An encounter between Jesus and a group of Pharisees is recorded in the 18th chapter of the gospel of Luke. The Pharisees are described as “certain which trusted in themselves that they were righteous, and despised others.” Jesus then told a parable of a pharisee and a publican (usually considered by the Jews to be unethical in the way they collected taxes) who went to the temple to pray. In the parable, the Pharisee says: “God, I thank thee, that I am not as other men are, extortioners, unjust, adulterers, or even as this publican.” One gets the impression from Luke’s history that the Pharisees would not have disagreed with this description of their self-esteem.
That’s disgusting! Who did these guys think they were anyway?

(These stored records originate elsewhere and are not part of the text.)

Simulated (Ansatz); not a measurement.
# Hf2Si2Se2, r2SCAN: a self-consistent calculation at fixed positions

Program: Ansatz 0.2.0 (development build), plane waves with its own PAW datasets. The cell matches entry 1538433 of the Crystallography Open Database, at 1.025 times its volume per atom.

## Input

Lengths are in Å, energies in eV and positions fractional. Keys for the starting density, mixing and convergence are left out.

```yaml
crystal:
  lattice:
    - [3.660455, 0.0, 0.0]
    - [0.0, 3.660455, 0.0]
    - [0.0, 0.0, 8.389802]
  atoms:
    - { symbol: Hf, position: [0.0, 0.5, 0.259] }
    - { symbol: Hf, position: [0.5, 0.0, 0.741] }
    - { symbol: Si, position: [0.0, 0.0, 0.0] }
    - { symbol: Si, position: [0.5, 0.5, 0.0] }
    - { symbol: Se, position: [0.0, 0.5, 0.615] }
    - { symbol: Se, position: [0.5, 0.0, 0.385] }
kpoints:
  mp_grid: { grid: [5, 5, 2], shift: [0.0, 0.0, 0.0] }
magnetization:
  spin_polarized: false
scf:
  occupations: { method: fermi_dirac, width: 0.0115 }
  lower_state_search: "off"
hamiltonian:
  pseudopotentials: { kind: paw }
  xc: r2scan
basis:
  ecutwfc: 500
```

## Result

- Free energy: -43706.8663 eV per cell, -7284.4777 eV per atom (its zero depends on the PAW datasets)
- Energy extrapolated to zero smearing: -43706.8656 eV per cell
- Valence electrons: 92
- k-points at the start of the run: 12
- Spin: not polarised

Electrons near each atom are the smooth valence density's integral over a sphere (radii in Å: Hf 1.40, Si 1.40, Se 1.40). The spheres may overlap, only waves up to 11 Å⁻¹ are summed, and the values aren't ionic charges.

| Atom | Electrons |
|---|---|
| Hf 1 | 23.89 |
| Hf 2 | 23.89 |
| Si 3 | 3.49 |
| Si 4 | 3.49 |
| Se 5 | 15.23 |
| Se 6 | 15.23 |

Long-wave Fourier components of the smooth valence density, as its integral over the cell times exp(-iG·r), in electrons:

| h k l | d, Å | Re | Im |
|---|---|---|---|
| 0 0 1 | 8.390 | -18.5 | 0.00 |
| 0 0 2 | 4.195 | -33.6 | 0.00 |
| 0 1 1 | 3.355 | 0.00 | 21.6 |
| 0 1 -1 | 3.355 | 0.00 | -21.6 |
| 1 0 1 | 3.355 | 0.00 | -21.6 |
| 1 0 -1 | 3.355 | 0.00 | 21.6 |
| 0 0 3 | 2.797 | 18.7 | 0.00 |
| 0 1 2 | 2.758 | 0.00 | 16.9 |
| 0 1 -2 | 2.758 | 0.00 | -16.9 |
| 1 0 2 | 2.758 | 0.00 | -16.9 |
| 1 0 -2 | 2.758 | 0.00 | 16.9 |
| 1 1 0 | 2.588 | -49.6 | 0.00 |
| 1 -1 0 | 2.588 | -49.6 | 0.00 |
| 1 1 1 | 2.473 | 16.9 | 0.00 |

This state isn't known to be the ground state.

Umm…. Wait a minute. Is it possible that Jesus told that parable for my benefit? Have I never had thoughts that sounded pretty much like the Pharisee in Jesus’ parable? If I start to think that I am better than that Pharisee, could it be that I have begun to think just like he did?
Ouch! That really hurts.
It hurt even more the first time. That was back in 1970. I was young, not sure if I really believed in God or if I could believe the Bible, but I was beginning to consider it. I thought that if there was a God, He would surely see that I was doing the best I could under the circumstances. Things were not going well for me, but all the things that were going wrong were the fault of other people.
One afternoon, I opened the Bible at random and read the first verse that my eyes lit on. That verse told me “So then because thou art lukewarm, and neither cold nor hot, I will spue thee out of my mouth” (Revelation 3:16). I had an instant picture of someone who had taken a sip of something disgusting and wanted to get that awful taste out of his mouth. That was what I was to God. All of a sudden, I knew that I could blame no one but myself for the problems in my life and that I needed help.
I really had no idea what I was getting into when I asked God for that help, but that was the major turning point in my life. It seems that I still need periodic reminders that on my own, without God, I am “wretched, and miserable, and poor, and blind, and naked” (verse 17).
After one has been a Christian for a number of years, there is a temptation to feel that now I have got it all together, I understand what it takes to lead a devout and holy life, and thus I am a better person than all those other people who do not have this understanding.
That is Pharisaism, and Jesus constantly warned about it. The Pharisees complained that Jesus kept company with sinners and Jesus upbraided them for the hardness of their hearts. “ Jesus saith unto them, Verily I say unto you, That the publicans and the harlots go into the kingdom of God before you” (Matthew 21:31).
What kind of people do we think we are?